Book Review

D'Asia Vu

by

Vestiges of War: The Philippine-American War and the Aftermath of an Imperial Dream 1899-1999

In this vast, truly magnificent anthology, editors Angel Velasco Shaw and Luis H. Francia have enabled several dozen academics, writers, painters, poets, and video/filmmakers to document the gobbling up of the Philippines by U.S. imperialism. Dedicated “to all the innocent casualties, living or dead, of a war that never should have happened,” the anthology is devoted to a war of which most Americans have never even heard and a history of which many Filipinos are only vaguely aware. Appropriately enough, Velasco Shaw, a filmmaker who teaches at New York University’s Asian/Pacific Studies Program and Institute, begins her introductory essay with a poignant reminder from Czech novelist Milan Kundera:

Forgetting is a form of death ever present within life…. But forgetting is also the great problem of politics. When a big power wants to deprive a small county of its national consciousness it uses the method of organized forgetting…. A nation which loses awareness of its past gradually loses its self.

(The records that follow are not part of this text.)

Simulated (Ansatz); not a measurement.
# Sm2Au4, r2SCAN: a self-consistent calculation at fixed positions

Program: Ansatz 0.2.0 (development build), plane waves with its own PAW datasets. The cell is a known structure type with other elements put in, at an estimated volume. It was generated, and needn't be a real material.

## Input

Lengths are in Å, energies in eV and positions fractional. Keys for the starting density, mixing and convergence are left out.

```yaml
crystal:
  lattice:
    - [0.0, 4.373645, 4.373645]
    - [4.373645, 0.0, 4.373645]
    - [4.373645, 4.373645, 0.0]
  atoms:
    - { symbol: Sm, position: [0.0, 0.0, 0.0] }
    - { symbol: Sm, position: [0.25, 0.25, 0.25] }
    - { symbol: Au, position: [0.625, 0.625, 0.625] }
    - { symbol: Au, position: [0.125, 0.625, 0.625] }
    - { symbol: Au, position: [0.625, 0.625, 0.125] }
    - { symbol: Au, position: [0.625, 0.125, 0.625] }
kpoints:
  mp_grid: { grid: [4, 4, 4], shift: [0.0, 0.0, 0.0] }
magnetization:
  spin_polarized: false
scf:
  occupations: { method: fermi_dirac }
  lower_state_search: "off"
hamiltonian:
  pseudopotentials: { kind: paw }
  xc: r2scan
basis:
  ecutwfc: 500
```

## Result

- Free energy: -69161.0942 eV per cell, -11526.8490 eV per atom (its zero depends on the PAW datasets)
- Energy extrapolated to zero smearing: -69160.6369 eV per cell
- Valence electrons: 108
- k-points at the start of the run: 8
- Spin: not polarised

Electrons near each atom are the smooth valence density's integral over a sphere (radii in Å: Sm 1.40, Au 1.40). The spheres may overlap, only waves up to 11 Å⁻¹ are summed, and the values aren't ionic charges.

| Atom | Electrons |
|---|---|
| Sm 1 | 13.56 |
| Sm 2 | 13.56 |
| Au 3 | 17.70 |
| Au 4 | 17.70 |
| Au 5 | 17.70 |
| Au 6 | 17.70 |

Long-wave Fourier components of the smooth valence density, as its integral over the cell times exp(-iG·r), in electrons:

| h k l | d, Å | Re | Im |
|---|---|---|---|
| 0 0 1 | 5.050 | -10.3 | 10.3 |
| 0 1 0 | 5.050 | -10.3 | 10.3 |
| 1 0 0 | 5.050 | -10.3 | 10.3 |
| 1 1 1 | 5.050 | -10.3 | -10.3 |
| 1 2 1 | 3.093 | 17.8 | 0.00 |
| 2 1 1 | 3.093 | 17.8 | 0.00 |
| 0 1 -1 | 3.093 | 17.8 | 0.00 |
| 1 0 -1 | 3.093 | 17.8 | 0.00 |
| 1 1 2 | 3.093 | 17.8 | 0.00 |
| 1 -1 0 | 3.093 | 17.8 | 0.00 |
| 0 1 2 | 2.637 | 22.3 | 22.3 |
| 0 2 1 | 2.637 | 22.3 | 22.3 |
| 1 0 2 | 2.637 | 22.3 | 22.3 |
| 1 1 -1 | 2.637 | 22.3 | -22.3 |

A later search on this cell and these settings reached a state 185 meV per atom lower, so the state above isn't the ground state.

The anthology, which includes a wonderful selection of contemporary and archival photography, grew out of a four-week commemoration of the Philippine-American War that took place in February 1999 at New York’s Guggenheim Museum. Just as they did with the multi-media art exhibit, Velasco Shaw and co-editor Luis Francia, a poet, essayist, and author of the memoir Eye of the Fish (Kaya Press, 2001), ask us to reexamine not only the war itself, but also its aftermath. This includes the Philippine diaspora, contemporary pop culture, and the larger scope of U.S. foreign policy in Southeast Asia and elsewhere. Vestiges is partisan, writes Francia, “in the way survivors are partisan, thankful they are alive, taking steps to assure not only that they continue, but that their stories blossom into vigilant insight and mercy.”

We certainly could use a little of that vigilant insight and mercy right now; this is a work that couldn’t be timelier. At the turn of the 19th century, William McKinley claimed to have a direct pipeline to God. After the three-month Spanish-American War, God kept egging him on, urging him into what would turn into nearly a decade-long war in the former Spanish colony that God and McKinley had helped to liberate. Bypassing the revolutionary Philippine government, the United States forcibly claimed the Philippines for itself, granting it independence in 1946 and maintaining military bases for decades.

Now once again, God is apparently in direct communication with a U.S. president, telling him which countries to invade. And once again, there are U.S. soldiers deployed in the Philippines. In 1991, the Philippine Senate rejected the bases treaty with the United States, but in 1998 the two governments signed the Visiting Forces Agreement (VFA), which gives U.S. troops and warships access to Philippine ports. In the aftermath of September 11, President Gloria Arroyo invoked the VFA and the Mutual Defense Treaty and invited U.S. troops to help fight Abu Sayyaf, which Francia describes as a “kidnap-for-ransom outfit” that may have had ties to Al Qaeda in the past. “The Philippine government and the Bush administration are using the so-called ‘global war on terrorism’ as a Trojan horse,” Francia writes, “pushing their own agendas. [The Philippine government] has offered another front in exchange for U.S. aid, which all but dried up…. Washington sees the gang as an easy target, a possible opening for the Pentagon to regain control of the bases. D’Asia vu.”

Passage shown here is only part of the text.